Not on display
- Mark Titchner born 1973
- Digital print on 2 aluminium panels
- Image: 2930 × 2395 mm
- Presented by Vilma Gold 2006
We Want to Nurture and Protect is one of ten posters that Mark Titchner conceived for an installation entitled I WE IT in 2004. This series of works was commissioned by ‘Art On The Underground’ for display along the platform at Gloucester Road underground station in London. Each print quotes a different short, uncredited statement from the corporate manifestos of the top ten global brands. The texts represent a list of demands beginning with the words, ‘WE WANT’. The accompanying artwork refers to the design of trade union banners; employing multiple borders and symbols to draw attention to the words. The posters were digitally printed on to Signicolor aluminium sheets and attached to frame structures using aviation grade Velcro.
Titchner’s work explores the relationship between language, thought and action. Using fragments of text that he finds in various sources including political manifestos, song lyrics, religious and philosophical literature, he produces a consistently stylised mode of address. Works are characterised by ornate graphic detail, hard-edged typography and dynamic combinations of black and red that evoke associations with agitprop. Words are encountered as orders, demands or declarations. A central theme is the relationship between what the artist has called, ‘human will’ and ‘inscription ... the idea that inscription, in any form, is a manifestation of that act of will – the act of writing following the act of speaking’ (quoted in Mark Titchner, p.90).
In this work, the title slogan, ‘WE WANT TO NURTURE AND PROTECT’ is printed in one of the artist’s signature typefaces at the centre of the poster to form a column of text. The words are crowned with a laurel motif and superimposed over a heraldic shield and a celestial scheme of clouds and radiating lines. Leafy decoration and a series of brightly coloured borders in red, orange and yellow make a bold frame for the text. Titchner’s dense, graphic scheme draws associations with the work of William Morris (1834–96) and ornamental patterns that became popular in the nineteenth century when decorative objects began to be mass produced. It also infers the idea of transcendence or an alter state that is shaped by the artist’s interest in a diverse range of graphic design that includes artwork for psychedelic posters, heavy metal music albums and evangelical leaflets.

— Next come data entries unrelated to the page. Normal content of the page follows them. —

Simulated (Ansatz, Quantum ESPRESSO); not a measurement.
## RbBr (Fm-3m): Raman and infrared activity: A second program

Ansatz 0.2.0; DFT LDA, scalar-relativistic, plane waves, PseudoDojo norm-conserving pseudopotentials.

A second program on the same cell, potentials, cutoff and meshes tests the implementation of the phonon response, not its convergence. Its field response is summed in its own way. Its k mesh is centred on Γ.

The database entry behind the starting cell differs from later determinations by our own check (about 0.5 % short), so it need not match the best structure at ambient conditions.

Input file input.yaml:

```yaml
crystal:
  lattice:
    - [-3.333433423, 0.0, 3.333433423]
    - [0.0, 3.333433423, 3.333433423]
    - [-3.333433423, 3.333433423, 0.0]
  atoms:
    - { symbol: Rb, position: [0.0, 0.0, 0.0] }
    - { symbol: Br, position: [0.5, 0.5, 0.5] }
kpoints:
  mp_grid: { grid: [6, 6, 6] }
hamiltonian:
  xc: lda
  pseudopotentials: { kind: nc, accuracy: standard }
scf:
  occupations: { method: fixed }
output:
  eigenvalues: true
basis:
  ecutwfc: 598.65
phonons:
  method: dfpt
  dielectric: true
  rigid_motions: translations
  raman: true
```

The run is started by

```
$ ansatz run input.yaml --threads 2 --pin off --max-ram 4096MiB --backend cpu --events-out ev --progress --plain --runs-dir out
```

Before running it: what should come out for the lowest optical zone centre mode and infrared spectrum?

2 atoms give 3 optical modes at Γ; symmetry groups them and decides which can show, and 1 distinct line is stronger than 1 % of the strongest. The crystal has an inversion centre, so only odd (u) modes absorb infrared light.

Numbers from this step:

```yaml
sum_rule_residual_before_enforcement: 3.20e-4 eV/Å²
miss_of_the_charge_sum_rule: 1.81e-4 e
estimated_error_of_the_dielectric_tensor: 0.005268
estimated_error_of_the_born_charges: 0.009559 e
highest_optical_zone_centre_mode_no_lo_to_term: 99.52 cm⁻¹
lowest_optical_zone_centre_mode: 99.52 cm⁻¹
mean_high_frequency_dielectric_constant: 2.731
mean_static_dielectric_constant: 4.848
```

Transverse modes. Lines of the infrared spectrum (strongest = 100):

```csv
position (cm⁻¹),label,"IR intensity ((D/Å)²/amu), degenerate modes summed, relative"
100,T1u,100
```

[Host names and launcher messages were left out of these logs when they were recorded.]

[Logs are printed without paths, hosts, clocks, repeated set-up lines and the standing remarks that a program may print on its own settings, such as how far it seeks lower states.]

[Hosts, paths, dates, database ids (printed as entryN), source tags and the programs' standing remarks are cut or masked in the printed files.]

I WE IT conflates the mantras of late capitalism with references to radical politics. Titchner’s statements and their number are constructed in allusion to declarations such as the American Black Panther Party’s Ten Point Program (1966), a series of economic and political demands reflecting the hardships of the time when the Black Panther Party was active (1960s–1970s). Together they suggest an undefined form of agency or a set of aspirations, the notion of collective struggle towards common goals. They invoke a utopian quest for another reality, affirming a dilemma between the desire for progress and a persistent sense of failure that is a recurrent theme in Titchner’s work.
Mark Beasley (ed.), Mark Titchner, Why and Why Not, London 2004.
Mark Titchner, exhibition catalogue, Arnolfini, Bristol 2006.